Updated

An Afghan commander said Wednesday that Afghan and U.S. forces killed more than 70 Taliban (search) rebels in a seven-day operation in a mountainous southern district, including at least 20 militants who died in a single clash.

Coalition and Afghan forces returned late Tuesday from the scene of the fighting — the rugged Daychopan district of Zabul province — as the Taliban fighters they had been hunting had either been killed or fled the area, said Jan Mohammed Khan.

Khan, who is commander of Afghan forces and also the governor of neighboring Uruzgan province, said 73 Taliban fighters were killed and 13 captured over seven days, while six Afghan government forces and four coalition soldiers were wounded, and none killed.

"We have finished our operation against the Taliban," Khan told The Associated Press.

U.S. military officials were not immediately available for comment. Previously, officials had reported at least 40 insurgents killed in the past week.

Daychopan, a remote area and Taliban stronghold, lies near the borders of two neighboring provinces, Uruzgan and Kandahar, some 190 miles southwest of Kabul.

It was also the focus of fierce clashes last August and early September which left well over 100 Taliban and one American special operations soldier dead — the heaviest fighting since the hardline Islamic militia was ousted by U.S.-led forces in late 2001.

In the latest battle, Khan said that U.S.-led troops backed by jet fighters and helicopters on Tuesday launched an assault on 100 Taliban militants who ambushed a convoy in an area called Sharaboz Kothal.

"We collected 21 bodies," Khan said. "The rest ran back into the mountains." Among the dead were two local Taliban commanders, Mullah Jabar and Mullah Jalan.

On Wednesday, military spokesman Lt. Col. Tucker Mansager told reporters in Kabul that 20 anti-coalition fighters were killed in what he described as "the latest of several aggressive engagements by the Marines."

He said that two Marines (search) and two allied Afghans were wounded — although earlier a Marine spokesman had said five Marines were hurt. Neither official mentioned air strikes.

Some 2,000 Marines based in Uruzgan have clashed repeatedly with large bands of militants in the region.

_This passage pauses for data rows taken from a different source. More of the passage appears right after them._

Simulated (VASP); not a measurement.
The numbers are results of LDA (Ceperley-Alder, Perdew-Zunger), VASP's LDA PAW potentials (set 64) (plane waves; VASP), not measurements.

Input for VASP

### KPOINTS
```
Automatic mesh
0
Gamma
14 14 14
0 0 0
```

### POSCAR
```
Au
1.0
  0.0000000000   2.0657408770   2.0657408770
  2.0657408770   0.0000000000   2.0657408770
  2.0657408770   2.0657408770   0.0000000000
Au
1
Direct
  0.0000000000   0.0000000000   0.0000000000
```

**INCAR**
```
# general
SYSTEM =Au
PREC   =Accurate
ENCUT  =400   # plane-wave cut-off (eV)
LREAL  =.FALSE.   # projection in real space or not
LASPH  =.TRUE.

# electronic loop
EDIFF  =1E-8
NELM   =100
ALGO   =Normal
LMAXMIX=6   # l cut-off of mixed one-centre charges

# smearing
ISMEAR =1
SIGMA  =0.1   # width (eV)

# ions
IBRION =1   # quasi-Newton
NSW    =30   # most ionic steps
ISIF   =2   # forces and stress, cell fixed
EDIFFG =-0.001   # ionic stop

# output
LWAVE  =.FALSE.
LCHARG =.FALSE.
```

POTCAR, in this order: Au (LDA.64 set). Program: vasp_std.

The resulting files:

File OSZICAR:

Another Taliban commander was killed Tuesday near Musa Qala in Helmand province, some 280 miles southwest of Kabul, said Mohammed Wali, a provincial government spokesman.

The commander, Mullah Malik, and another man opened fire on troops who tried to stop their car. Both were killed when the soldiers returned fire, Wali said. Two soldiers were wounded.

About 450 people have died across Afghanistan this year in a wave of violence that has cast doubts on plans to hold national elections in September.